The second parameter is the "size_bunch" which is the number of SQL insert statements in each column of the "SQL out" sheet. This sheet is used to load your data to an MySQL or other remote database.
The index sheet
The index sheet data
The index sheet contains you index data. It can be edited by hand say, to correct mistakes or remove duplicates.
It has buttons that can be used to run various macros. The first button "Index term in the clipboard and add row" copies the data in the clip board to the next available row and puts all the data into one cell. It then starts a series of userforms which allow you to decide the way these data will be indexed.
How you select the first level indexing term
Once you select the first level term another selection needs to be made. That is whether the data is a given name family name that needs to be reversed in the indexing process. If you say it is a family name indexing the family name will appear in colum "C" and the Given name in column "D".
Index Family name first
Select Volume part and Page
Finally you select the Volume, Part and Page numbers. The defaults for this selection are the values in these columns in the row immediately above the new one.
Creating the SQL
The SQL Base sheet
On this sheet you can add the name of the SQL table and its fields. There are then used to create the SQL for putting you data on the web. The create table statement is in the cell D12 and the header for the insert statenments is in cell E12.
To run the macro go to the Visual basic window or click on the macros button in the View ribbon and run the export_sql macro.
The excel macro workbook
Also see the "How to use this workbook" sheet in the workbook.

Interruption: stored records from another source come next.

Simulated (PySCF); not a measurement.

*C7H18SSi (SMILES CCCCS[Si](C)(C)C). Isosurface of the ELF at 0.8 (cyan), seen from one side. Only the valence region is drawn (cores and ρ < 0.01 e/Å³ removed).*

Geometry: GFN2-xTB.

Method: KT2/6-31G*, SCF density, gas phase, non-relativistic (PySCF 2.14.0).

Creating a text index for including in a document
To make a text index run the macro make_text_index. The index will not have duplicates and will have the pages numbers separated by commas. The text index can be found on the "all index text out" sheet and be used as an aid to see whether your indexing has been consistent. There will be a semi-colon and space after indexed term, and a comma between each page number. You can use search and replace to have other characters as separators.